After hearing months of testimony from experts, state disaster officials and pipeline employees, jurors were sent Friday to deliberate the criminal charges filed against the company responsible for a busted pipeline that leaked more than 140,000 gallons of oil into the Pacific Ocean at Refugio State Beach in 2015.
Plains All American, which owns the ruptured Line 901, argued that the oil spill was an accident, not a crime.
But prosecutors told jurors in their closing argument that Plains All American acted with "willful ignorance" and violated its own oil spill response plan.
The pipeline rupture led to the deaths of dozens of animals along the Central Coast, with animals impacted by oil from the breached line traced as far south as Huntington Beach, according to prosecutors.
Defense attorneys argued that crew members monitoring the pressure of the line noticed a change in pressure but thought it was from turning it on and nothing abnormal.
"They put an individual with a high school diploma in charge of a high pressurized crude oil pipeline," prosecutors said in closing arguments.

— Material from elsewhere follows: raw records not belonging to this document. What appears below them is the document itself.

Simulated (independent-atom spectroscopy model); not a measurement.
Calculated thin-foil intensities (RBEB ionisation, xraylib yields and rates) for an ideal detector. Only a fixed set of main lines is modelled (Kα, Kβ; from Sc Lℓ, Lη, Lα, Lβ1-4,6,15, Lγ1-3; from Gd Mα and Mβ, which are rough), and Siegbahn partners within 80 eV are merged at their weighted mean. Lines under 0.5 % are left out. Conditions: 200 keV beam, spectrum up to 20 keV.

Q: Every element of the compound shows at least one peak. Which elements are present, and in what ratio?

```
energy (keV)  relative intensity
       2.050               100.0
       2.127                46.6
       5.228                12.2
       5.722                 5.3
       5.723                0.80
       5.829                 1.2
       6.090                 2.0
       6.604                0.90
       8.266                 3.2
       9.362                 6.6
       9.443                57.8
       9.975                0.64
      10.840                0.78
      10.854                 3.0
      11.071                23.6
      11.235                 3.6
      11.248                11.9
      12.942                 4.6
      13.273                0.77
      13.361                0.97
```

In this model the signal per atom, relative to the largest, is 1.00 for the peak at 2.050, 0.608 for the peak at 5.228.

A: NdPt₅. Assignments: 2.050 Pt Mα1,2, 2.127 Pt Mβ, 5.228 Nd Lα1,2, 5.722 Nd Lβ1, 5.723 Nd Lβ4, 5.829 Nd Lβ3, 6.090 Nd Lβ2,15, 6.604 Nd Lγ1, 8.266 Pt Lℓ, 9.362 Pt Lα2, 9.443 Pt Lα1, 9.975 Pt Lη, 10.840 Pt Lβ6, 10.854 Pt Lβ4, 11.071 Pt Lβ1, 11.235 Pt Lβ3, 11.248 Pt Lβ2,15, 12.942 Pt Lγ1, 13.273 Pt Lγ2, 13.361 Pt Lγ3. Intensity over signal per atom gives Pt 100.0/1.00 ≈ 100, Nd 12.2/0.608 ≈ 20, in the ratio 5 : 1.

The prosecutor added that once the leak was discovered, it reportedly took pipeline managers more than two hours to report the spill.
Prosecutors said two hours to respond is the state guideline for "non-emergency response" and that the time frame for emergency response is 30 minutes.
"That’s how (Plains All American) does business," the prosecutor said. "There’s no problem until it’s staring them in the face. If Plains had done their job and made notifications when their pressure changed, this whole thing could’ve been prevented."
The prosecutor said the "true hero" of this disaster was the pump censor that ultimately shut down the flow of oil, preventing further contamination.
Jurors were shown images of the animals slicked with oil when they were found dead.
The defense claimed the animals could’ve died from other complications, like becoming entangled in fishing line, gunshot wounds, or malnourishment.
But prosecutors argued the impact is clear and the deaths of the animals are due to Plains All American’s criminal behavior.
Defense attorneys said just because Plains All American’s oil ended up in the ocean, doesn’t make them entirely culpable.
"If you put gas into your car and someone steals your car and drives it into the Pacific, you did not place gas into the ocean," the defense attorney said.
Jurors were sent to deliberate the 15 charges, including three felonies. It’s unclear when they might return with a verdict.